Dynamic linking

优质
小牛编辑
139浏览
2023-12-01

WebAssembly enables load-time and run-time (dlopen) dynamic linking in the MVP by having multiple instantiated modules share functions, linear memories, tables and constants using module imports and exports. In particular, since all (non-local) state that a module can access can be imported and exported and thus shared between separate modules’ instances, toolchains have the building blocks to implement dynamic loaders.

Since the manner in which modules are loaded and instantiated is defined by the host environment (e.g., the JavaScript API), dynamic linking requires use of host-specific functionality to link two modules. At a minimum, the host environment must provide a way to dynamically instantiate modules while connecting exports to imports.

The simplest load-time dynamic linking scheme between modules A and B can be achieved by having module A export functions, tables and memories that are imported by B. A C++ toolchain can expose this functionality by using the same function attributes currently used to export/import symbols from native DSOs/DLLs:

#ifdef _WIN32
#  define EXPORT __declspec(dllexport)
#  define IMPORT __declspec(dllimport)
#else
#  define EXPORT __attribute__ ((visibility ("default")))
#  define IMPORT __attribute__ ((visibility ("default")))
#endif

typedef void (**PF)();

IMPORT PF imp();
EXPORT void exp() { (*imp())(); }

This code would, at a minimum, generate a WebAssembly module with imports for:

  • the function imp
  • the heap used to perfom the load, when dereferencing the return value of imp
  • the table used to perform the pointer-to-function call

and exports for:

  • the function exp

A more realistic module using libc would have more imports including:

  • an immutable i32 global import for the offset in linear memory to place global data segments and later use as a constant base address when loading and storing from globals
  • an immutable i32 global import for the offset into the indirect function table at which to place the modules’ indirectly called functions and later compute their indices for address-of

One extra detail is what to use as the module name for imports (since WebAssembly has a two-level namespace). One option is to have a single default module name for all C/C++ imports/exports (which then allows the toolchain to put implementation-internal names in a separate namespace, avoiding the need for __-prefix conventions).

To implement run-time dynamic linking (e.g., dlopen and dlsym):

  • dlopen would compile and instantiate a new module, storing the compiled instance in a host-environment table, returning the index to the caller.
  • dlsym would be given this index, pull the instance out of the table, search the instances’s exports, append the found function to the function table (using host-defined functionality in the MVP, but directly from WebAssembly code in the future) and return the table index of the appended element to the caller.

Note that the representation of a C function-pointer in WebAssembly is an index into a function table, so the above scheme lines up perfectly with the function-pointer return value of dlsym.

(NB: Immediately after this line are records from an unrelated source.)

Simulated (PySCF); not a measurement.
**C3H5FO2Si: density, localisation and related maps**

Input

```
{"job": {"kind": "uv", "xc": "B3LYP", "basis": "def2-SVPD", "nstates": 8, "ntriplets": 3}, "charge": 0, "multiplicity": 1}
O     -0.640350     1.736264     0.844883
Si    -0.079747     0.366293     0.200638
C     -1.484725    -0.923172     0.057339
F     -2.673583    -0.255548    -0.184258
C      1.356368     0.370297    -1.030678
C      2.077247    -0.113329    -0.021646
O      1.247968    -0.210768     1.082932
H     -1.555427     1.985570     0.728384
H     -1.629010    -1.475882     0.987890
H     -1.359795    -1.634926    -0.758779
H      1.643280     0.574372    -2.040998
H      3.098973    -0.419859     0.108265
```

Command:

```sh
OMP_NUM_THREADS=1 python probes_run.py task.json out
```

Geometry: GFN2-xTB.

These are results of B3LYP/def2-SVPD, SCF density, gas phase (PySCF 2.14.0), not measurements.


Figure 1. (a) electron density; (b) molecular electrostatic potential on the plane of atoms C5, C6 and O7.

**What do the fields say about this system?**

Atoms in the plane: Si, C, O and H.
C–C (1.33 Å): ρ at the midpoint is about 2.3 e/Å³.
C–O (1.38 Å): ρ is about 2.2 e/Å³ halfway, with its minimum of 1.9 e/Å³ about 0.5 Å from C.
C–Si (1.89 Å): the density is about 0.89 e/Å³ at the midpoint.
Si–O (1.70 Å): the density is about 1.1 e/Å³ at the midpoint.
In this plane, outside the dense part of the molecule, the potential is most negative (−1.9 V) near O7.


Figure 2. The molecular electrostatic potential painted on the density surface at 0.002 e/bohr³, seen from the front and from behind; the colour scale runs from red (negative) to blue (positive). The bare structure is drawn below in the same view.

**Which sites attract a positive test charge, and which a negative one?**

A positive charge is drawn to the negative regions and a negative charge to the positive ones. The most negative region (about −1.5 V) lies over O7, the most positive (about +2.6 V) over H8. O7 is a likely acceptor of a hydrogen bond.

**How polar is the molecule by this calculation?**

More complicated dynamic linking functionality (e.g., interposition, weak symbols, etc) can be simulated efficiently by assigning a function table index to each weak/mutable symbol, calling the symbol via call_indirect on that index, and mutating the underlying element as needed.

After the MVP, we would like to standardize a single ABI per source language, allowing for WebAssembly libraries to interface with each other regardless of compiler. Specifying an ABI requires that all ABI-related future features (like SIMD, multiple return values and exception handling) have been implemented. While it is highly recommended for compilers targeting WebAssembly to adhere to the specified ABI for interoperability, WebAssembly runtimes will be ABI agnostic, so it will be possible to use a non-standard ABI for specialized purposes.